Diahann Carroll will co-star in director/writer/star Robert Townsend’s “The Five Heartbeats,” a film about the rise and fall of a black singing group in the 1960s. Carroll plays the wife of the group’s manager, running a modeling school who teaches the guys how to walk, dress and act with class. Dancer Harold Nicholas, of the legendary Nicholas Brothers, handles the choreography. Cameras roll March 19. Fox distributes.
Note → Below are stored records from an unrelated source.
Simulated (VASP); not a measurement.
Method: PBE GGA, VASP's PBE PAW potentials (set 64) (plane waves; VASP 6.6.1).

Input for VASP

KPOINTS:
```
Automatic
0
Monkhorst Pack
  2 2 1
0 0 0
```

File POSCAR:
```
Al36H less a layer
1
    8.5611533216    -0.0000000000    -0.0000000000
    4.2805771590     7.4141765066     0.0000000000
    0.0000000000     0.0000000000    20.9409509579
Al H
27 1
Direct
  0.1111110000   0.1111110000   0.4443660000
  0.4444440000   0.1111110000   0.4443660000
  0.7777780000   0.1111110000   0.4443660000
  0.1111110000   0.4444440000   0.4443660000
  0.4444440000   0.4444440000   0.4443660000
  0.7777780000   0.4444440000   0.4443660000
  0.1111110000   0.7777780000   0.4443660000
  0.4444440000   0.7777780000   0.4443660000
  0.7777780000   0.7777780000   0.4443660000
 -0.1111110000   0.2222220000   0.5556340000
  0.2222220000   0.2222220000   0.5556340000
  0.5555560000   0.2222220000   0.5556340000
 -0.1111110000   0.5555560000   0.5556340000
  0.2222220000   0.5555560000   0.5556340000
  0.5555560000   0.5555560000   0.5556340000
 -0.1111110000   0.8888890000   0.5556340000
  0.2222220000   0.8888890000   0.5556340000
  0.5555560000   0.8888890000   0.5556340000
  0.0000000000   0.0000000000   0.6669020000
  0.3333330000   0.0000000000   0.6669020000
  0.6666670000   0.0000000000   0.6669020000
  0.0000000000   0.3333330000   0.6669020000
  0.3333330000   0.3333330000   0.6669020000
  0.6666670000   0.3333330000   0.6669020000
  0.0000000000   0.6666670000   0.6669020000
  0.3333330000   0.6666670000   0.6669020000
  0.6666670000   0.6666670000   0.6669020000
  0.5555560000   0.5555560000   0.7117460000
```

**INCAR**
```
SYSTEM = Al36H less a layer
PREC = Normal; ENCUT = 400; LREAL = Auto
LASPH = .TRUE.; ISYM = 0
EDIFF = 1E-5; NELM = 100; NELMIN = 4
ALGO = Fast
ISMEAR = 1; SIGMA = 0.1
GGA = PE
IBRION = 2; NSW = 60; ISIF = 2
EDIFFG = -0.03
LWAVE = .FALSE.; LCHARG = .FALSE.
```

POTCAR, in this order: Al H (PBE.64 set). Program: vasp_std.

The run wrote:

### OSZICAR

Karen Black plays a woman who murders elderly boarders for their Social Security checks and buries her victims in the backyard in Grand Am Ltd’s “Evil Spirits,” which begins shooting in L.A. Thursday. Joan Caulfield (one of Paramount’s top stars of the ‘40s), Bert Remsen, Michael Berryman and Arte Johnson are also set in this black comedy inspired by a recent news story. Gary Graver, Orson Welles’ longtime cinematographer, directs from a script by Mikel Angel (who will also act in the film). Sidney Niekerk produces.

Raymond Burr is into the John Candy comedy “Delirious,” which rolls Wednesday in L.A. and New York for MGM/UA. Tom Mankiewicz directs this tale of a soap opera writer who awakens from an accident to discover his characters have come to life. Emma Samms, Jerry Orbach, Renee Taylor also star.